First, in close coordination with the new Iraqi government, we are broadening our air campaign against ISIL targets to protect Americans threatened by ISIL and advances that ISIL is making, and also to prevent humanitarian catastrophe, the U.S. military has already conducted more than 170 successful airstrikes.

These strikes have disrupted ISIL tactically and helped buy time for the Iraqi government to form an inclusive and broad-based governing coalition led by the new Prime Minister.  That was one of President Obama's essential preconditions for taking further action against ISIL, because the Iraqi people, the Iraqi people, must be united in their opposition to ISIL in order to defeat them.  This is ultimately their fight.

The new broader air campaign against ISIL targets will enable Iraqi security forces including Kurdish forces to continue to stay on the offensive and recapture territory from ISIL and hold it.
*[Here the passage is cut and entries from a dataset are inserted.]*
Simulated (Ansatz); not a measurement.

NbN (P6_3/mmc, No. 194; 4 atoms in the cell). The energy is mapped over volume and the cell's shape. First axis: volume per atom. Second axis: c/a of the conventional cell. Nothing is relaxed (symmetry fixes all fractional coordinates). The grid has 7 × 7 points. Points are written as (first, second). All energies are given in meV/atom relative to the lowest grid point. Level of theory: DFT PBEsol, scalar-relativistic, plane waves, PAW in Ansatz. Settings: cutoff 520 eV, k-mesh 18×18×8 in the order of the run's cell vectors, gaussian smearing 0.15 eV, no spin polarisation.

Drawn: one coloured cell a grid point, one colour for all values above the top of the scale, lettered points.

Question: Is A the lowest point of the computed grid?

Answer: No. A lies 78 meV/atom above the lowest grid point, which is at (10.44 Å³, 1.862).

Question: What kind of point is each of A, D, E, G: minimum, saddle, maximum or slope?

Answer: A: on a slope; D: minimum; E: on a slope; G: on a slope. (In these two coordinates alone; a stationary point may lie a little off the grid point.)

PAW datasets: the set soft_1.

The President of the United States has the constitutional and the statutory authority to use military force against ISIL in Syria as well as Iraq. Because ISIL operates freely across the Iraqi/Syrian border and maintains a safe haven in Syria, our actions will not be restrained by a border that exists in name only.

CENTCOM's plan includes targeted actions against ISIL safe havens in Syria, including its command-and-control, logistics capabilities and infrastructure.  General Dempsey and I have both approved and spent considerable time reviewing and adapting the CENTCOM plan which General Austin, as I noted, briefed to the President in Tampa yesterday.

The second element of the strategy is to increase our support for forces fighting ISIL on the ground.  Not American forces, but forces, Iraqi forces, fighting on the ground.

To support Iraqi and Kurdish forces, the President announced last week that we would deploy an additional 475 American troops to Iraq.

Part of that number includes approximately 150 advisers and support personnel to supplement forces already in Iraq conducting assessments of the Iraqi security forces.  This assessment mission is now transitioning to an advise-and-assist mission with more than 15 teams embedding with Iraqi security forces at the headquarters level to provide strategic and operational advice and assistance.

By the time all these forces arrive, there will be approximately 1,600 U.S. personnel in Iraq responding to the ISIL threat.  But, as the President reaffirmed yesterday in Tampa, American forces will not have a combat mission on the ground.

Instead, these advisers will continue to support Iraqi and Kurdish forces, including the government's plans to stand up Iraqi National Guard units.  These units are to help Sunni communities defeat ISIL in their area.

The best counterweights to ISIL are local forces and local citizens, the people.  As you know, in June, the President asked Congress for the necessary authority for DOD to train and equip moderate Syria opposition forces, and $500 million to fund this program.  And, again, we appreciate yesterday's House vote to amend the Continuing Resolution with language authorizing this train-and- equip program.

Saudi Arabia will host the training program to this mission.  And the Saudis have offered funding and additional assistance with recruiting and vetting.

The $500 million request the President made in June for this train-and-equip program reflects CENTCOM's estimate of the cost to train, equip and resupply more than 5,000 opposition forces over one year.  This is the beginning of a multi-year, scalable effort designed to eventually produce an even larger opposition force.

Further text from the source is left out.